NBA: Does it need to improve?Published 3:39pm Monday, February 28, 2011
After recently resurrecting my interest in the National Basketball Association last summer, I have missed out on several great accomplishments.
Kevin Garnett was able to win his first title, Ray Allen also won his and Paul Pierce was able to win one, too. Kobe Bryant finally was able to win a title with out “Twizzim” or “Kazaam” or “Shaq” roaming underneath the hoop. Instead, he was helped out by Pau Gasol and Ron Artest. I also felt bad for LeBron James as he “gave it his all” to get the Cleveland Cavaliers an NBA championship, only to fall short once again. Now James teams up with D-wade and Chris Bosh in Miami.
Carmelo Anthony, a player I loved watching in his one year at Syracuse, now has moved on to New York, with Chauncey Billups, to join Amare Stoudemire in making Spike Lee credible again to root for the Knicks. But the question I have after all this excitement is can the NBA last at this rate?
We all love watching guys pair up in the all-star game and look for additions to our favorite teams that add the perfect balance, but has David Stern let his operation get too out of control? I would like to think so. With whispers of contraction circulating through the NBA, is it any wonder why our team and other small markets could be on the chopping block. With so few superstars in basketball, it is making it less appealing to watch a product that has five or six superstar teams and several has beens and never will bes.

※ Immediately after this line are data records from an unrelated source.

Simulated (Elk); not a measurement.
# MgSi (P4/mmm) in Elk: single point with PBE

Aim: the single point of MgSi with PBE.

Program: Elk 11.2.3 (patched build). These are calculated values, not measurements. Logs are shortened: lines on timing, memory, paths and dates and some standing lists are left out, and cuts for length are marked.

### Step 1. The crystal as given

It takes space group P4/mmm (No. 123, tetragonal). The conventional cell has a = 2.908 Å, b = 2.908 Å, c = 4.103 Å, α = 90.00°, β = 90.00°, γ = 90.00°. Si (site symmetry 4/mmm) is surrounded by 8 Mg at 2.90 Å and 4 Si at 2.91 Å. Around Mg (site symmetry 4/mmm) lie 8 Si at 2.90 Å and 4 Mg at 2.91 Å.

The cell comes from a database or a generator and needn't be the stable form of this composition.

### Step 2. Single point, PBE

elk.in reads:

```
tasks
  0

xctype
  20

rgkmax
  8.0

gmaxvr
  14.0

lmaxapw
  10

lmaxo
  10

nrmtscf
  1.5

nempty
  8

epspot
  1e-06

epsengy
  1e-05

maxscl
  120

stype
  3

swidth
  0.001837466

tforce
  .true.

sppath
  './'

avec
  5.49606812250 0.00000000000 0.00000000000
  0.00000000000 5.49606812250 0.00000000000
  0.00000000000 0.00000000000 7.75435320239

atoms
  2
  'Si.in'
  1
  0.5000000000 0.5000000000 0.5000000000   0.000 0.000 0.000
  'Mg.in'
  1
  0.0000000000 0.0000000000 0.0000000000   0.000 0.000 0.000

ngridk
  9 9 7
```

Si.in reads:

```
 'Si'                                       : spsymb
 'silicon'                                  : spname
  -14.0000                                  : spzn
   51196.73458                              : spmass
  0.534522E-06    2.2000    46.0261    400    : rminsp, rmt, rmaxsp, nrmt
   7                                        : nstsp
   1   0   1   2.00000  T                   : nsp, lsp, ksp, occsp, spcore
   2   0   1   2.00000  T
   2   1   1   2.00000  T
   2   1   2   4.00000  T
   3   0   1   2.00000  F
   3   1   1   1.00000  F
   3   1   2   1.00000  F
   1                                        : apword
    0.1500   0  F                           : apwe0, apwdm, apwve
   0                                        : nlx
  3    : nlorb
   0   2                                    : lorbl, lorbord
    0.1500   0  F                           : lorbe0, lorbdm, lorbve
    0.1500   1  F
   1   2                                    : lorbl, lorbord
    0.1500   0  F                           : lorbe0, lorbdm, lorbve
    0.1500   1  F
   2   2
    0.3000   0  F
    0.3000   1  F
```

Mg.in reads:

Growing up, baseball seemed like the sport that championships were bought in the off season, but the NBA has turned into an uncontrollable monster that sees rookies leave to greener pastures after three years and never sees cellar dwellers crawl out of the darkness.
Last night, the “New Look” Knicks were able to defeat the “Preseason Crowned Champs” Miami Heat 91-86. Never being a person to favor any New York team, it is hard to admit that I do want to see the Heat crash and burn. Minnesota fans’, whatever team you root for, have an underdog complex. So seeing LeBron James and his minions fall to the Knicks was kind of rewarding.
Under the radar, a new collective bargaining agreement is being sorted out in the NBA. Mr. Stern needs to make the sport something of parity and watchable in order to not decline their slimming revenue. I believe that there are several things that need to be fixed in the NBA that would improve the sport.
First, eliminate dumb and senseless trades. It is hard to get excited to watch the T-wolves play, knowing that around trade time they are going to have “a ton of cap room next year” because they are paying J.R. Rider’s expiring contract that they picked up in a trade for Kevin Love. Next, bring about a hard salary cap. The Knicks will be able to pay whatever luxury tax that the acquisition of Anthony brings and add more players. The NBA needs to create a salary cap that allows teams like Atlanta and Memphis to be competitive. Lastly, get rid of the lottery system and create a reasonable rookie play scale. Three year rookie contracts make the idea of a draft pointless as most players know that they will not stick around past their third year. The lottery system was suppose to help prevent teams from throwing games, but now it has caused deserving teams from getting their rightful pick. Also, it hasn’t happened yet, but what if the recently crowned NBA champ’s ball gets pulled from machine?
I know I don’t have all the answers to the problems that face basketball and I don’t believe that the NBA does either. With the league becoming less and less appealing to more and more people it is hard to see how it can survive.